Large Banks Ease CRE Lending as Recovery Gains Traction

Large banks are easing CRE lending standards and seeing stronger loan demand, signaling renewed momentum for institutional CRE deals.
Large banks are loosening CRE lending standards and seeing stronger loan demand, signaling renewed momentum for institutional real estate deals.
  • The Federal Reserve’s April 2026 Senior Loan Officer Opinion Survey showed large banks easing standards across commercial real estate loan categories, even as smaller banks tightened selectively.
  • Institutional borrowers drove stronger demand for core commercial and multifamily loans, while construction and land development lending remained softer.
  • Improving credit conditions, rising transaction volumes, and stronger REIT valuations suggest the CRE recovery is broadening despite macroeconomic uncertainty.
Key Takeaways

Principal Asset Management reports that commercial real estate lending conditions are stabilizing — and in some corners, improving faster than expected. The Federal Reserve’s April 2026 Senior Loan Officer Opinion Survey (SLOOS) showed that large US banks eased lending standards across construction, core commercial, and multifamily loans during Q1, marking an important shift after years of tighter underwriting.
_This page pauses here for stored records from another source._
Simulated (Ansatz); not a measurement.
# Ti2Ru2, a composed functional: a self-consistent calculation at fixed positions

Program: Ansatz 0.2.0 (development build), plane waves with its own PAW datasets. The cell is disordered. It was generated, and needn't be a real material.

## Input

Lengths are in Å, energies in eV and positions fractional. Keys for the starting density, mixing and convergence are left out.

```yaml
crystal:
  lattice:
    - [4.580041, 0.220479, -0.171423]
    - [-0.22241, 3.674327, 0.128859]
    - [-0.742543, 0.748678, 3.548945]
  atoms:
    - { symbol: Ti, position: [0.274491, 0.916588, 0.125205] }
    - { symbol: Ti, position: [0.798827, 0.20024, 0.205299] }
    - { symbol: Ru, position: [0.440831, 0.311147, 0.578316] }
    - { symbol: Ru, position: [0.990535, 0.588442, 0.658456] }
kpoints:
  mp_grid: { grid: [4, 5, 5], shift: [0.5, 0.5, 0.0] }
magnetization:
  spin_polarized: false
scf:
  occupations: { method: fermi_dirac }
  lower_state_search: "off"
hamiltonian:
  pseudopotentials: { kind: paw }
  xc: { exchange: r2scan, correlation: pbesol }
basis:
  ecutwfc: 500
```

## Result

The headline survey result showed lending standards largely unchanged overall, but the underlying data revealed a growing divide between large institutions and smaller lenders. According to the Fed survey, large banks also reported significantly stronger demand for commercial and multifamily loans, signaling renewed activity from institutional-quality borrowers despite ongoing geopolitical and trade-related volatility.

A Split Market for CRE Lending

The biggest takeaway from the Fed’s survey was the divergence between lender groups. Large banks loosened standards across all three major CRE loan categories, while smaller domestic banks tightened standards for construction and multifamily loans and held commercial lending steady. Foreign banks also reported modest tightening.

Loan demand followed a similar pattern. Large lenders saw stronger appetite for core commercial and multifamily debt, while smaller banks reported weaker demand for construction and multifamily financing. Foreign banks stood out as an exception, reporting modestly stronger demand across all categories.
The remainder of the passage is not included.